If you’ve ever been rudely woken up from a deep and serene sleep thanks to a heavy cat sitting on your chest and wafting cat breath into your face, you’re not alone. Staring at humans while they sleep is a common cat behavior, albeit a puzzling (and sometimes annoying) one.
As it turns out, cats stare at people a lot, not just while they’re sleeping. Cats often stare at you while you’re awake for the same reasons they stare at you while you’re peacefully sleeping. Cats sometimes stare at walls or other innominate objects, but that’s often a sign of a cognitive issue (and something to get checked out by your vet if you notice it happening).
Let’s take a look at some of the top reasons a cat might be staring at you while you sleep, and learn some helpful tips for putting a stop to this behavior (if you want to!).
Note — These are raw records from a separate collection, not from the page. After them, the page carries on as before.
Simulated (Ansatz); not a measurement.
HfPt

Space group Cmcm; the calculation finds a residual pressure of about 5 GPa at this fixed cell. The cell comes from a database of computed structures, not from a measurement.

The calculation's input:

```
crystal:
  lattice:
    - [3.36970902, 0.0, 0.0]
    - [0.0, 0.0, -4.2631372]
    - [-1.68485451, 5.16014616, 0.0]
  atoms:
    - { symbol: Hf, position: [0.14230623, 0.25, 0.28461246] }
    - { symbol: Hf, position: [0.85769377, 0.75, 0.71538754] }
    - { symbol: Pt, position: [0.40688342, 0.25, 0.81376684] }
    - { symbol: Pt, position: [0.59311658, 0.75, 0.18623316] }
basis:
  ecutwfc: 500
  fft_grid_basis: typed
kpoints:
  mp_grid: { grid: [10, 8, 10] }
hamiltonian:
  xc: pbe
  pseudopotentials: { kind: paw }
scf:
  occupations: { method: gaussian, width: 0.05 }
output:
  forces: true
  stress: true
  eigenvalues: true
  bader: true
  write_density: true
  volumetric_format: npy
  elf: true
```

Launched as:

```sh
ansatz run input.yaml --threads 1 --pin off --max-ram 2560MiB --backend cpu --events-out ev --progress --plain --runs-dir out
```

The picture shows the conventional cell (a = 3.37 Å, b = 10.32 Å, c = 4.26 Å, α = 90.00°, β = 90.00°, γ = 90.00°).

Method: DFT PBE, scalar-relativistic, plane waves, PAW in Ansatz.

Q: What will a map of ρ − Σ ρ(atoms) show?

Hunger is one of the biggest reasons you might wake up to a cat staring at you while you sleep, eyes boring deep into your face, especially if this occurs in the early morning hours. Almost nothing motivates a cat more than an empty food bowl. If you notice that your cat is routinely waking you up in the early morning hours, then racing over to the food dish, you can bet that it’s ready for breakfast.
There are a few ways to stop a hungry cat from staring at you and waking you up before you are ready. One solution is locking your cat out of your room while you sleep (this one has its drawbacks—no warm, purring cat to cuddle with at night). This doesn’t always work anyway. Some cats are determined to get to you no matter the barrier, and will paw or scratch at the door or meow loudly until you give up and let them in.
Another option is to invest in an automatic feeder that dispenses breakfast right on time so your cat doesn’t feel the need to wake you up. You can also fill some puzzle feeders with some of your cat’s regular meal and leave them in various places in the house for your cat to “hunt” for its food.
If you wake up in the middle of the night to your cat staring you down in the dark, chances are she wants to play. Cats are crepuscular, which means they are naturally most alert and active at dawn and dusk. This can be problematic for a cat living with humans, who often prefer to sleep past sunrise. Luckily, cats sleep a lot—about 13 hours a day on average. This means your cat won’t be up the entire night, though it might feel energized for part of the night. Your cat may entertain itself by prowling around the house or hitting up the food bowl (see above should the food bowl go empty). But some cats, especially kittens, can’t resist the temptation to try to wake you up, too, so they can have someone to play with.
The key to getting your kitty to sleep more at night involves engaging it in more activity and play in the early evening hours. From the time you come home from work, make it your mission to play with your cat, using feather wands, tossing fuzzy mice or balls to chase, or having a fun session with the laser pointer (be sure not to shine the light into your cat’s eyes). Later, when it’s closer to bed time, wind things down with some quiet cuddling and pets on the couch. With enough activity in the evening, your cat should be ready to settle down to sleep when it’s time to get into bed.
Fear or Pain
If your cat is afraid or feeling anxious, she might sit close to you and stare in an attempt to communicate its concern. Cats might also crawl close and stare intently at you if they are experiencing pain. If your cat doesn’t usually stare at you while you’re sleeping, but suddenly begins to do it regularly, take a closer look at the situation. If you have another cat in the house, make sure your cat is not being pestered, ambushed, or even attacked. If your cat is limping, resists being touched, stops eating or drinking, or experiences changes in its litter box habits, schedule a visit with your vet for a checkup.
If your cat stares at you while you sleep, it might simply be conveying its deep love and affection for you. If the staring is accompanied by purring, head butts, slow blinks, and facial rubbing, you can be certain that she’s expressing her love. This reason for your cat staring at you while you sleep is harder to resolve than some others, and maybe you don’t want to, especially if your cat is not disturbing your beauty rest. After all, cats can be choosy with their affection, so roll over, pull up the covers and consider yourself blessed to be loved by your feline friend.